Each sample was submitted to the spam filters using their respective HTTP APIs. The classification results were compared with the expected outcomes to calculate accuracy scores. A test is considered passed if the platform correctly classifies the sample as either spam or non-spam.

Latency Tests

To measure the average latency of each spam filter, we conducted five consecutive classifications using the same content (text only). The latency, defined as the full HTTP round-trip time, was recorded. Tests were conducted from AWS data centers located in two regions:

  • EU Region: AWS eu-central-1
  • US Region: AWS us-west-1

By testing from these locations, we ensured a comprehensive assessment of the response times from different geographical points.

Statistical Analysis

The accuracy was determined by the proportion of correctly classified samples out of the total number of samples. Latency was averaged across the five tests for each region to provide a representative measure of performance.

Environment Variables

To execute the test, you'll need API Keys for each system. Follow the instructions in the documentation to create them and configure them in a .env file. Refer to the shared.ts file for available ENV variables.
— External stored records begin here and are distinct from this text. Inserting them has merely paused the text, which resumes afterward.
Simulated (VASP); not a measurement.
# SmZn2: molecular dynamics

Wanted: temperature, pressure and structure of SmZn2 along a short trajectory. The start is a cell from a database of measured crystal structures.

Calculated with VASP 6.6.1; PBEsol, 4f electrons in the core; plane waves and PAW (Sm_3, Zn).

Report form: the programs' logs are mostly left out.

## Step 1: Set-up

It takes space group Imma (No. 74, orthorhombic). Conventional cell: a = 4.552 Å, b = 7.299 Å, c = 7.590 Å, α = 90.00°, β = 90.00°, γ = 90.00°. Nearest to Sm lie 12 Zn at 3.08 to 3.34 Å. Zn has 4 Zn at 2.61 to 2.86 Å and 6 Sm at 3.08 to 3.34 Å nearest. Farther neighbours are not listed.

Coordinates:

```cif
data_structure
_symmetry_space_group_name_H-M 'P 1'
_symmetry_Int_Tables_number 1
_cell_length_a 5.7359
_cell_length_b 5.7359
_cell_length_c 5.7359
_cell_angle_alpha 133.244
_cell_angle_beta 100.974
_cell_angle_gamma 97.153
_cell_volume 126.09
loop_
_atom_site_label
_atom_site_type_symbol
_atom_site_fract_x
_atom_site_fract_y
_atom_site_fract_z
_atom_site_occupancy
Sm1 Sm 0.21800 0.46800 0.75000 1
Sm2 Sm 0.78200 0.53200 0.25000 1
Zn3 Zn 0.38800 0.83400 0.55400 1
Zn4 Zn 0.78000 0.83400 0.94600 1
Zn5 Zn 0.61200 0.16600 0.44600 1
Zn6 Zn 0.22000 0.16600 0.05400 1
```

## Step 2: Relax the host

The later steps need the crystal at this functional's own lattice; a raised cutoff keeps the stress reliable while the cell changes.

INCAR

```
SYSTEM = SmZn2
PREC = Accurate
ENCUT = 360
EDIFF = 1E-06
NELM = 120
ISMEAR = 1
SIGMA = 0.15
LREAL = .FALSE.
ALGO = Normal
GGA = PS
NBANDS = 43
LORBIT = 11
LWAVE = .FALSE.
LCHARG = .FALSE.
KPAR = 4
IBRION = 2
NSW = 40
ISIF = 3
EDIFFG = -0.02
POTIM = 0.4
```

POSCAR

To avoid problems with rate-limiters, each test is executed after a delay of 25 seconds, configurable with TEST_DELAY env variable (in milliseconds).

Usage

You'll need Bun to execute the test.

1. Configure your API Keys in .env.

2. Run the classification tests:

bun run classify.ts

3. Run the latency test:

bun run latency.ts

Results

Explore the accuracy data in the /data folder and access the full report in the /report folder.